7zip is a good bet, but it can't outperform an esd compressed file (as esd is designed for ensuring highest compression rates for Microsoft OSes), the most it gets you is around 85-90 % compression ratio on Ultimate mode, I haven't tried the other software package that you mentioned, and it is not a freeware, If you have some info regarding it, Can you post the typical compression ratios?
Correct me if I'm wrong, but with this script. I can / should; 1. Extract the install.wim from the regular ISO. 2. Run convert.cmd 3. Script will output install.esd install.esd will be the only file needed to restore it back to an ISO (if needed) with esd decrypter. and; I can safely discard my original ISO? Thanks
Abbodi1406's wim<>esd is for install.esd/wim not for iso>esd. Iso to esd you have to do manually by exporting the indexes install/boot.wim index 1 and 2 and another index (there is a thread about doing this from about one year ago where someone asked it and murphy78 answered it) to esd. The best way to archive iso's is svf(/sfx), 1 source iso and all others are svf(/sfx) patches.

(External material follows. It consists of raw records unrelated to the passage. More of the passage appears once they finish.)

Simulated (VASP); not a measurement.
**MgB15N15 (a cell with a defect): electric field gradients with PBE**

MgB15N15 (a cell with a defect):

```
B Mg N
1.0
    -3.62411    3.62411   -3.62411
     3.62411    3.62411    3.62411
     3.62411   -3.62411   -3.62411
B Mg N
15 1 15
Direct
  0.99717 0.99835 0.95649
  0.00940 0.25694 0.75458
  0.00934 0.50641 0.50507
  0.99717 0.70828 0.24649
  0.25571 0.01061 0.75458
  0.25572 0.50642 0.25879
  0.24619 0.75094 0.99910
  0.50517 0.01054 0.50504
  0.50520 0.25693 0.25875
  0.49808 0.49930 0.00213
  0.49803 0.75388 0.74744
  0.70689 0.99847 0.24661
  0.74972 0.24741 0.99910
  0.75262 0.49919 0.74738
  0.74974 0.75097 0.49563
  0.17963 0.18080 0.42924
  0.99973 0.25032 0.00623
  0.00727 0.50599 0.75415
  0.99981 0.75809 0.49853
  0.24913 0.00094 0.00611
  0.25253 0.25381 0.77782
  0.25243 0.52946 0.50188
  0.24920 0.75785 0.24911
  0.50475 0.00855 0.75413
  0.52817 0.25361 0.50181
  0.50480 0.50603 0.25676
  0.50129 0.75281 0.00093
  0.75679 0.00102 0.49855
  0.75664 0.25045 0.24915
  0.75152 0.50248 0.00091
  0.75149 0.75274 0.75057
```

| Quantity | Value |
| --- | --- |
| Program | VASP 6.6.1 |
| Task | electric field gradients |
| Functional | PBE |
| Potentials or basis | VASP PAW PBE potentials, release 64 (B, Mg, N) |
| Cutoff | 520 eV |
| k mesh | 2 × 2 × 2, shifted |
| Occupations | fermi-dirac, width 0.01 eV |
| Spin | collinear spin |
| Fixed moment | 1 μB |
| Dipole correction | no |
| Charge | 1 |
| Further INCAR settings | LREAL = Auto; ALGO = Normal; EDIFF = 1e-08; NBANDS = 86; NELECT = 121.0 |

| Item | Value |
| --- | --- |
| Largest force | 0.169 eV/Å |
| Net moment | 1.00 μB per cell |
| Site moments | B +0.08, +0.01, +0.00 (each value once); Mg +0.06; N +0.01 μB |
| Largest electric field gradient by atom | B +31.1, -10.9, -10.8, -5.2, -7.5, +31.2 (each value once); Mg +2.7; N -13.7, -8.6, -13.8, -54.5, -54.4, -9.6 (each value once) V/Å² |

To put it simple: there isn't any apps for to convert ISO to ESD! The ESD is a special MS Apps, NO 3.party available. And the use is quite limited! Just to mention, the compression ratio varies, depend on type and size of the used files. That said, the compression ratio will never be equal, and any given amount will be simple not true!
If someone can hand me the wimlib info command to view the content of the esd file (not install.esd but downloaded esd) it will be cleared up, i'm searching my inbox for abbodi1406's pm containing it.
Not any other, only windows iso you can already save space by converting install.wim to install.esd converting the whole iso also save it more, but you would need to convert it back to iso in order to be able use it normally
Thanks for the answer. My question were just rhetoric, for to get to know the limits! I didn't need to do that 'work' for my own for to save space, that I've more than enough! It just was to clear what could be done because the OP and others talked about!
I've tested it with "en_windows_10_enterprise_2016_ltsb_x86_dvd_9060010.esd". It resulted in a 800MB smaller esd (option 1) but when reconverting to iso it got this filename: "14393.0.160715-1616.RS1_RELEASE_CLIENTENTERPRISES_VOL_X86FRE_EN-US.ISO". EDIT: i found out which "index" i forgot, it's the empty iso. If i remember correctly: 1.windows setupmedia 2.boot.wim #1 3.boot.wim #2 4.install.wim #xx
Good job abbodi, however, the statement echoed in the CMD file (below), gives the impression that the conversion process should work if there are spaces in the file name or path: echo ============================================================ echo Enter / Paste the complete path to the ISO file echo ^(without quotes marks "" even if the path contains spaces^) echo ============================================================ But the conversion process terminates if the path or the file name has spaces. Ensure all spaces are removed or replaced with underscores or other (legal) characters.